After a Nasser-instigated revolution in Syria, he pushed for a merger of the two countries into the “United Arab Republic.” Next, he appointed a high commissioner to administer affairs in Damascus and benefited from the services of a sadistic secret police chief. The Ba'ath Party of Syria wanted only to be Nasser's political tool, seeking closer union with Egypt. For Nasser, total devotion was not enough. Once he took over, Nasser sought to dismantle surviving trace elements of Syrian independence.

"The speed with which Nasser proceeded to squander" the "adulation" he enjoyed in Syria "was remarkable, writes Rowell. There was a "mismatch between Nasser's intentions and Syrians' expectations." A period of vicious instability followed that forced the Egyptian overlords out. Nonetheless, a pro-Nasser faction emerged that included a certain captain Hafez al-Assad. He, too, had been on  Nasser's payroll, was influenced by his style of rule, and lived in Cairo, perhaps rubbing elbows with Saddam Hussein. In September 1970, Assad wrested control of the country.

The psychopath does not fall far from the sociopath. Hafez's son Bashar replaced his father in July 2000. At least 350,000 Arabs have been killed in the fighting to keep the Assad clan of Alawites in power. Bashar, having butchered his way back into Arab good graces, is today a rehabilitated member of the Arab League hectoring Israel and praising the "Gaza Resistance."

In Lebanon, Nasser played a central role in stoking the 1958 intramural fighting, which heralded the unraveling of Lebanon's delicate sectarian political system. Then in 1964, he created, funded, and trained the Palestine Liberation Organization. He endorsed the ascendency of Cairo-born Yassir Arafat in 1967, as he edged out the PLO's founding chairman, Ahmad Shuqayri of Lebanon. The Palestinians had arrived in Lebanon after the 1948 War. By 1968, their "refugee camps" (opposition to permanent resettlement is a core ethos of Palestinian victimization) became autonomous, and PLO militias developed into a potent armed force. Nasser pressured the disintegrating Lebanese polity into accepting the “Cairo Agreement” (1969), which created a state within a state and gave the PLO the right to attack Israel from Lebanon. The country never regained sovereignty over its borders.

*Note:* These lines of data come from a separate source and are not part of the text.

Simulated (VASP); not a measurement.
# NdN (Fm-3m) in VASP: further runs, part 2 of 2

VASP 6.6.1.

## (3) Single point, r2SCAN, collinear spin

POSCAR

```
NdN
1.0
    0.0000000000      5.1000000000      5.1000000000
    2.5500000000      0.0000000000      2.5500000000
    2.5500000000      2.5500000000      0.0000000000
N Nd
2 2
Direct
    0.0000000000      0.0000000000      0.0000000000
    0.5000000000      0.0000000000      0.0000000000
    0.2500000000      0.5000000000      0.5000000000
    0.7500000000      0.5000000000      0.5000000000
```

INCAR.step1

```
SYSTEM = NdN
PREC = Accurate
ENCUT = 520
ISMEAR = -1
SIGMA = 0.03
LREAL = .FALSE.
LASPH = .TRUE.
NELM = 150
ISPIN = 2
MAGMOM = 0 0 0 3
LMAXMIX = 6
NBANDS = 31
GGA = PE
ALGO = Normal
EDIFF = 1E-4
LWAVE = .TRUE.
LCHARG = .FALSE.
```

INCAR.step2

Nasser also did his darndest to overthrow Jordan's King Hussein (father of the current monarch Abdullah II). The young Hussein tried to placate Nasser, seek his guidance, and follow his lead. With Nasser's deceitful approval, Jordan flirted with becoming a member of the pro-Western Baghdad Pact. To his credit, the King experimented with democratic institutions, but Nasser's agents exploited every opening to undermine his regime. Nasser employed the Syrian secret police to destabilize Jordan. He tried repeatedly and continually failed to kill Hussein by poisoning his food and even his nasal spray and (using the Syrian airforce) shooting down his plane. Cairo either ordered or acquiesced to the assassination of Jordanian politicians close to the King. Fear that a genuine parliamentary government would be exploited to create insecurity helps explain how Jordan devolved into what it is today: a police state.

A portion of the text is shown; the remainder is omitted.